Late submission of experimental data 

In some cases, experimental data submitted shortly before the oral proceedings before the boards of appeal was found to be late filed and so inadmissible under Art. 114(2) EPC 1973. The reason invoked was that the handling of such data was more cumbersome and time-consuming than that of scientific publications, since it usually called for counter-experiments (T 342/98, T 120/00, T 157/03, T 311/10). In T 760/05 the board confirmed that filing an experimental report shortly before the date indicated by the board as the ultimate date for filing submissions ran counter to the principle that sufficient time should remain for the adversary to study it and perform counter-experiments. Similarly, in T 569/02, the board held that comparative experiments normally required careful consideration by the other party, including discussions with technical experts, who could not be expected to be immediately available. It might also be necessary for the other party to repeat the tests or perform other tests themselves. The board did not consider that the relevance of the tests played a role, since even relevant evidence of this type should not be filed at such a late stage in the proceedings. The comparative tests filed one month before the oral proceedings were found inadmissible regardless of their possible relevance.

Moreover, if oral proceedings have been arranged in inter partes proceedings, experiment results must be submitted sufficiently well in advance for the other party to have the opportunity to perform counter-experiments (e.g. T 270/90, OJ 1993, 725; T 939/90, T 375/91, T 685/91, T 305/94). Very late submission of experiment results (seven weeks before the oral proceedings) is contrary to a fair and expedient procedure (T 375/91, T 1008/05). In T 832/08, the board found that, where comparative experiments were submitted, the other parties had to be afforded sufficient time, so as not to breach their right to equal treatment.

In T 356/94 the board pointed out that any late-filed facts or evidence could be admitted in the opposition proceedings in so far as such facts or evidence were subsequently discussed by the parties concerned in accordance with Art. 113(1) EPC 1973, which meant allowing the parties sufficient time, depending on the nature of the facts or evidence submitted, to provide explanations. Taking into consideration comparative tests presented on the same day as oral proceedings were held could constitute an infringement of the other party's right to be heard, since the latter had had no material opportunity to check them (see also T 481/00, T 567/02).

In T 673/07 the late filed test report was not admitted into the proceedings. The admission of the late filed test report would either be unduly disadvantageous for the respondents, if no possibility of verification were conceded, or would require an adjournment of the oral proceedings and unduly prolong the proceedings, if a possibility of verification were conceded.
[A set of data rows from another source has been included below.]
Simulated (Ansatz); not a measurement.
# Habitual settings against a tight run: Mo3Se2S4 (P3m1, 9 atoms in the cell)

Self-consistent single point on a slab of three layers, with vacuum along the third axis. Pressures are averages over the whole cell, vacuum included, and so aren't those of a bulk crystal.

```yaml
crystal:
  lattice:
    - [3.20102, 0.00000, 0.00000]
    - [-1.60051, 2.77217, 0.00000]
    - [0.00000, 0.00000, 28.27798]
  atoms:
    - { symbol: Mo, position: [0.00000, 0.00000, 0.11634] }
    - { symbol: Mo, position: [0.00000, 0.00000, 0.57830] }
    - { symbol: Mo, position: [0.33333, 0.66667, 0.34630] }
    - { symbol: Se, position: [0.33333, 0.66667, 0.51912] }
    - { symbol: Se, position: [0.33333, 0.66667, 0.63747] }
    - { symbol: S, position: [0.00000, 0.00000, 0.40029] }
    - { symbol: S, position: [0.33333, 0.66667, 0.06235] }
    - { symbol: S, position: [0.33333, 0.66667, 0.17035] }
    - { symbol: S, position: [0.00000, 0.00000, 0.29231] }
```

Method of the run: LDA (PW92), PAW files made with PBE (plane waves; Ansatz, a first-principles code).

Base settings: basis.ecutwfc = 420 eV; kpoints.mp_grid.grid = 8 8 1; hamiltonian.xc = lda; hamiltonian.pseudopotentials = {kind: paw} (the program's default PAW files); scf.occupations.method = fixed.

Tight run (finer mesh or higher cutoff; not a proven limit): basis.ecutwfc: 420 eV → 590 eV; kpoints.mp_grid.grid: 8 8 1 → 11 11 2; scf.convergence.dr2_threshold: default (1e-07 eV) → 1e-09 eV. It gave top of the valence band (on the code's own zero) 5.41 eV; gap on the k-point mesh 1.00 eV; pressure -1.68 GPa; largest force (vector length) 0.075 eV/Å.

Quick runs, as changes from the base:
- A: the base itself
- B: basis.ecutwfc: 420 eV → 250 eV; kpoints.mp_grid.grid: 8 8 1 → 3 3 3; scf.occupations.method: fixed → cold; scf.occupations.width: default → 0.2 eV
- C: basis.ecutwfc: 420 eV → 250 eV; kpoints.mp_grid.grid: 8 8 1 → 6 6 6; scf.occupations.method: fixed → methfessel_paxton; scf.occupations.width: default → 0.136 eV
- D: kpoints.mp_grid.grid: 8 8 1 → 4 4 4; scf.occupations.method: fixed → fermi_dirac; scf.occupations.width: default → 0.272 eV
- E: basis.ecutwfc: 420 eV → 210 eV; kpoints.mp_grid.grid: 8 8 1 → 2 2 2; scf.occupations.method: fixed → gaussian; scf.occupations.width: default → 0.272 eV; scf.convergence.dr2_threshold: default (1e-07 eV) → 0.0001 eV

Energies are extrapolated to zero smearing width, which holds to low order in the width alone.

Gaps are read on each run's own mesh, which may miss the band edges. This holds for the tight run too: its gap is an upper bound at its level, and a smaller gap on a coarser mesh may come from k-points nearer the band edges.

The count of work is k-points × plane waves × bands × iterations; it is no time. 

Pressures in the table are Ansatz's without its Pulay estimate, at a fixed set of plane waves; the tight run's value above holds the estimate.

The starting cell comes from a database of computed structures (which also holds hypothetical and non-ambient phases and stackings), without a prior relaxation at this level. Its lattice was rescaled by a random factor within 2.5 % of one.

In T 192/09 the late filing of the additional experimental report could not be seen as an abuse of procedure. The new results had been submitted one month before the oral proceedings, in accordance with the instructions of the board. This had provided the respondent with adequate time to examine the data, decide if counterexperiments were necessary and assess whether it was feasible to provide these within the available time. If the respondent had concluded that this was not possible, then it was within its rights to file a reasoned request for postponement of the oral proceedings.